Baker's execution was carried out despite the efforts of death penalty foes, who said the state has yet to fully review a 2003 study of capital punishment in Maryland that concluded race and geography play roles in how death sentences are meted out in the state. The case of Baker, a black man convicted of killing a white victim in Baltimore County, fit many of the purported disparities revealed by the study.

SOUTH CAROLINA LAST MEAL
SHAWN PAUL HUMPHRIES
December 2, 2005

...Humphries would have preferred to have been the 1,000th person executed...

Last Meal: Humphries requested a McDonald's hamburger, french fries, broccoli and cheese, oat cereal, and a Dr. Pepper.

The skinny: Humphries was put to death for the1994 murder of a store clerk.

More skinny: Humphries and accomplice Eddie Blackwell drank beer together for most of the day, then entered a Max-Saver convenience store with the intention of robbing the store. The owner of the store, asked Humphries whether he wanted anything. Humphries flashed a gun he had stolen the night before and replied he wanted money. There was some evidence to suggest the man then reached under the counter to get a gun. When he reached under the counter, Humphries fired a shot in the man's direction and fled from the store. The bullet fired by Humphries struck the owner in the head, killing him. Blackwell slumped to the ground in the store and was arrested. Humphies was apprehended later that day and immediately confessed. The crime was captured on videotape.

Blackwell was also convicted of murder, and sentenced to life imprisonment.

Leading up to: Humphries' lawyer said that he would have preferred to have been the 1,000th person executed nationwide since the death penalty was reinstated, so that his death would be a milestone. "In his view, No. 1,000 is sort of a landmark," the lawyer said.

Humphries requested permission to watch "The Wizard of Oz" and was given a TV and VCR, his lawyer brought him the videotape Friday morning. Officials said he played the tape, though he spent much of the time talking to family and friends on the phone and eating a last meal including a McDonald's hamburger and a Dr. Pepper.

Last words and such: Before the curtains opened at 6:03 p.m., the victim's widow looked toward other family members and whispered "I can't do it," and walked out of the viewing area without witnessing her husband's killer be put to death.

Then Humphries' attorney read a one-and-a-half-page handwritten statement from the death chamber before the execution in which Humphries apologized for the killing and used Bible verses to criticize the death penalty. "I hope that my execution brings the Smith family some peace," he wrote. "But now I want to say something to everyone who supports this or any execution. We are all sinners, so what gives you the right as a sinner to take away a gift that God gave?"

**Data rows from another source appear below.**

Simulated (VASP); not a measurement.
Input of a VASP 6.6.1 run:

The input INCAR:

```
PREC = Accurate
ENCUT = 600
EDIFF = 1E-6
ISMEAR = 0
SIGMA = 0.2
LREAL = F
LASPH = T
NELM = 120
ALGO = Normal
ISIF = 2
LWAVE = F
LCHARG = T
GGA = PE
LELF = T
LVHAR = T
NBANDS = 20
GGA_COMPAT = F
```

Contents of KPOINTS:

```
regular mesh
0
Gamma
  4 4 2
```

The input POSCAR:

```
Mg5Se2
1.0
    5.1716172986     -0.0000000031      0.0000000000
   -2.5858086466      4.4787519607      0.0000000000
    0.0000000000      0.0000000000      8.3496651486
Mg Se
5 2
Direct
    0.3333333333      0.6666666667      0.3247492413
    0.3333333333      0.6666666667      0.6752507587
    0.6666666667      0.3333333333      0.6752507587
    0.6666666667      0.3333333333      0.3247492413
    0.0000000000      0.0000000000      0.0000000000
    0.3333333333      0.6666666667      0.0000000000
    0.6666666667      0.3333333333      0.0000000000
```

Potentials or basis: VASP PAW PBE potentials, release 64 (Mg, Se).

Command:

At the end of the statement, Humphries looked toward the victim's sisters and mouthed "I'm sorry." One sister nodded in response. It appeared that a tear rolled down Humphries' cheek after the exchange.

Factoids: Humphries was the...

57th murderer executed in U.S. in 2005
1001st murderer executed in U.S. since 1976
3rd murderer executed in South Carolina in 2005
35th murderer executed in South Carolina since 1976

NORTH CAROLINA LAST MEAL
KENNETH LEE BOYD
December 2, 2005

...1,000...

Last Meal: Boyd requested a medium-well New York strip steak, a baked potato with sour cream, a roll with butter, a salad with ranch dressing and a Pepsi. Officials said he was pleased with his last meal.

The skinny: Boyd was executed for gunning down his estranged wife and father-in-law 17 years ago

More skinny: Boyd and his wife had an extremely stormy marriage for 13 years before she left and moved herself and her children in with her father. Boyd repeatedly stalked her, once handing one of their sons a bullet and a note to give his mother that said the bullet was intended for her.

On March 4, 1988 Boyd drove around with his boys, telling them that he was going to go and kill everyone at his father-in-law's home. When they arrived, he entered the home and shot and killed both his wife and her father with a .357 Magnum pistol. One of the woman's sons was pinned under his mother's body as Boyd continued to fired at her. The child scrambled out from beneath his mom's body and wriggled under a nearby bed to escape the hail of bullets.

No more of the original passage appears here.